The biggest problem with the US economic system is that it relies on debt to work. The Federal Reserve is the institution established in 1913 as a regulatory agency to smooth out the banking industry primarily through the control of how much currency is available at any given time. The assets that the Fed holds are essentially loaned out to banks creating one level of debt that all of the banks that in turn lend you money to "buy" a car, house, education, line of credit, etc. They have to then find a way to make money to pay back what they owe on the assets they have. Their debt gets passed off to the consumer in the form of other interest rates. Debt becomes a commodity to buy and sell like anything else.
So what happened when the Fed cut interest rates over and over again? It made more debt possible for consumers to "buy." The Fed passed it's low interest rate down to consumers to falsely stimulate the economy with the promise that people would be able to sustain their debt long enough to pay the interest rates thus expanding markets like housing, which stimulates construction companies and banks to sell more loans. The problem is that all of this was build on literally nothing! There was no real money there, only debt and interest. There would never be enough cash around to secure the massive debts that consumers were taking on. So what does the Fed do? Slows the growth by making cash more scarce forcing consumers to shell out liquid assets in the form of tax dollars and federal budget restructuring.
This is the system we have. A central bank controls the flow of money as a means to control what banks can do and thus what kind of economic growth we can expect. It is cyclical and built not on what people actually earn, but based on how much debt and interest people can pay in order to balance the system and pay all the way up to the top of the food chain.

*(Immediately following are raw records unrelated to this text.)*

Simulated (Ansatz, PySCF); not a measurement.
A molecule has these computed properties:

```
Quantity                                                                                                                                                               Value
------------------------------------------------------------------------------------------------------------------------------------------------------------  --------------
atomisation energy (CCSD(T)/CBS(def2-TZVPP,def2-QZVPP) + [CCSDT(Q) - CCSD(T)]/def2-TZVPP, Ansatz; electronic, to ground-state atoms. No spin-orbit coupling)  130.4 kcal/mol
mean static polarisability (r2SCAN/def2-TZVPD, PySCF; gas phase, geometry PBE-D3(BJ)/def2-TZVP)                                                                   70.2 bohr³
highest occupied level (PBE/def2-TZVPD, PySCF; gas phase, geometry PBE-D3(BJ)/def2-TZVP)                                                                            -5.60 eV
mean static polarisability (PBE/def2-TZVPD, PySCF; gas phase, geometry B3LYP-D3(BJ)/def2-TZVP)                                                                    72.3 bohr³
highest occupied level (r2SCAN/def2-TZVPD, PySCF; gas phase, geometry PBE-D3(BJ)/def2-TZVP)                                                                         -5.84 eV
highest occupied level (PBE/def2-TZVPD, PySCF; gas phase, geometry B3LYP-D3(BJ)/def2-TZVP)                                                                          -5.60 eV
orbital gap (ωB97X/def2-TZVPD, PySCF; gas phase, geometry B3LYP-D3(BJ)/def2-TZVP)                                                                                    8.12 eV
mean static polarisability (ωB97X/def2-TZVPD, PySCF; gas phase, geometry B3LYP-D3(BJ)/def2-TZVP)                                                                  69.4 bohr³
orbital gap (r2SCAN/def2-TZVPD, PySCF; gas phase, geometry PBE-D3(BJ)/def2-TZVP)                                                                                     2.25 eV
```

Debt is a form of economic enslavement. If an economy is built on debt and a promise to pay that debt back at an additional cost, people own very little (this is without even factoring in credit cards) and produce less than they actually owe. The only way for this equation to balance is if some people default on their debt, get kicked out of the system, and open up a debt that can be given to someone else. While bankruptcy helps right the ship for some people who have no choice, it does nothing for the banks since they have lost revenue in the deal. No one wins. But at least you are kicked out of the system for a time.
In many forms of the Lord's Prayer we pray, "Forgive us our debts, as we forgive our debtors." While this makes strong purchases on an understanding of the atonement I frankly don't buy, it works in this context very well. The second part of the phrase asks us to offer forgiveness to those who "owe" us something. It is an expression of charity, of grace as Jesus revealed in the Resurrection. The economic system we currently have where the most valued commodity is debt is a system that must reject charity. It only works if that charity results in someone, somewhere making additional money in order to make up for deficits in profits that charity actually creates. Tax breaks are one means of this. But true charity, giving of one's self and services with no expectation of a return on the investment is simply bad for the economy.
I am puzzled therefore at the rather vociferous social conservative movement that is assuaged by this free market capitalism built on debt, when Christian charity should work in the opposite direction. Because charity is ultimately so disruptive to the system, it captures the radical nature of a statement like "Give to Ceasar what is Caesar's and to God what is God's." This does not simply mean that we need to pay our taxes and go to church where we should tithe. What Christ demands first is love of God and neighbor which means forgiveness and charity to those with whom we associate at any level. The very system of the US economy must run counter to this understanding of the world. Devotion to God is devotion to something very different than system that relies on debt to survive and grow. It relies on a love that forgives debts as an act of devotion not to profit, but to God.
How radical can Christian faith be when not held under the thumb of a system that coerces people not to love, but to self-preservation? How revolutionary is a faith that proactively rejects this system in order to build the Kingdom of God rather than be complicit in building the Kingdom of the Free Market? How much is the church progressively failing in this revolution of faith?